Our Graphic Novelist Workshops spawned our writing workshops that take place in the fall.

What’s been the reaction among the students, teachers, parents?

This is the fourth year we have hosted the Graphic Novelist workshop at Powhatan School. Every year, we have more students and alumni coming than the year before. Several of our students have produced their own graphic novels. One of our young novelists has gone on to sell his work and another is heading off to Virginia Commonwealth University in the fall to study Communication Arts. Our parents and teachers love anything that gets kids reading more, writing more, and enthusiastic about the process.
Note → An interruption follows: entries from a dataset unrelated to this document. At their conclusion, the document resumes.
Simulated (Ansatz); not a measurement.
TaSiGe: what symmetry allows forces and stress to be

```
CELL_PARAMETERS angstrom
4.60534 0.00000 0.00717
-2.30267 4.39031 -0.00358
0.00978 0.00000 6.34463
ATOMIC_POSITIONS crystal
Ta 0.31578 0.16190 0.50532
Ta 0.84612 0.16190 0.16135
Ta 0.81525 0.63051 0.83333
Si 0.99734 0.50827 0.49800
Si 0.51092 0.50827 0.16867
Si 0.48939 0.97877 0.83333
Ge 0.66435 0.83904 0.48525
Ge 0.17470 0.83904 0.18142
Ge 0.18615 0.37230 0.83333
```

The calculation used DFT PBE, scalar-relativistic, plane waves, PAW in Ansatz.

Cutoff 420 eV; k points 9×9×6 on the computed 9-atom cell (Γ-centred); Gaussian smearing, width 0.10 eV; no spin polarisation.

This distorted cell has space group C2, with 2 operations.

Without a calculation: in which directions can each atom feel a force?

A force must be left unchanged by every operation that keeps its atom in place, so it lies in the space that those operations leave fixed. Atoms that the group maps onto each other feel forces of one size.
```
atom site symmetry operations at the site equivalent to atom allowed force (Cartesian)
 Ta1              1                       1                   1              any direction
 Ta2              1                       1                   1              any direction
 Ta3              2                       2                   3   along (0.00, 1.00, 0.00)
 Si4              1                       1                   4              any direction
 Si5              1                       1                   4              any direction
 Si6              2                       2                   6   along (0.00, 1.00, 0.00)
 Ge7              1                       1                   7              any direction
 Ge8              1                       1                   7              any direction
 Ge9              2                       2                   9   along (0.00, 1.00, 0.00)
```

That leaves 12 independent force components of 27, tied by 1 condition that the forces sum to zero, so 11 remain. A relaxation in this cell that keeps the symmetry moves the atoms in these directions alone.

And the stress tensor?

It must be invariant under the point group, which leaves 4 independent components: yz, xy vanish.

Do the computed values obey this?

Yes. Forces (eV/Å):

You always look for ways to add a new spin to the program. Can you briefly outline what you’ve done in the past and your ideas for the upcoming program in March?

Art by Carolyn Belefski
Our base group of participants come every year. A new spin on the workshop is essential. Our participants want to build on the skills and knowledge they’ve gained. We host different novelists each year. The novelists are active participants in determining what skill will be shared and how it will be taught. We coordinate this through a private Facebook group that gives current and previous presenting novelists and editors the opportunity to communicate ideas and experiences with each other. That helps mix things up a bit.

This year, I want to take it a step farther. I want to publish a collection of the works of the children and teens that participate in the workshop. To facilitate this goal, we’ve invited a former editor of the Magic Bullet to participate this year.

If other teachers and librarians might be interested in adapted a similar program at their school or library, what advice would you give them on how to get started?

First, they need a Matt. Matt helps me find the up-and-coming (and already there) graphic novelists and editors that I invite to our workshop each year. Visit another graphic novelist workshop. Our program is open to our students and the community at large. Visiting teachers and librarians are welcome at our Workshop (though I may put them to work).

What has been the most challenging part of the program?

Art by Hobbes Hillock
Funding. For the first three years we offered the workshop free or with a small fee for expenses. This year, funding has made it necessary to charge a $25 registration fee to cover the costs.


Friday, October 14, 2016

ReDistricted: 'Suffragist City'

There's a new installment of the serial online anthology ReDistricted featuring "Suffragist City" by local creators Tabitha Whissemore and Art Hondros.

http://www.redistrictedcomics.com/suffragist-city
Art by Art Hondros

Thursday, March 19, 2015

Part 2 of 'Terrible: Tsar Ivan IV'

Study Group Comics has published online the next chapter of Terrible: Tsar Ivan IV by local cartoonist Art Hondros and former Maryland writer/cartoonist Scott Mills.

Click here to read it.

First page from chapter 2

Monday, January 26, 2015

Hondros' Hometown of the 50 Foot Woman

Allison Hayes: The actress who got the FDA's attention … too late

A graphic tale of how Allison Hayes, star of the 1950s B-movie "Attack of the 50 Foot Woman," created a legacy with the FDA. Text and graphics by Art Hondros.

Washington Post Magazine (January 25 2015).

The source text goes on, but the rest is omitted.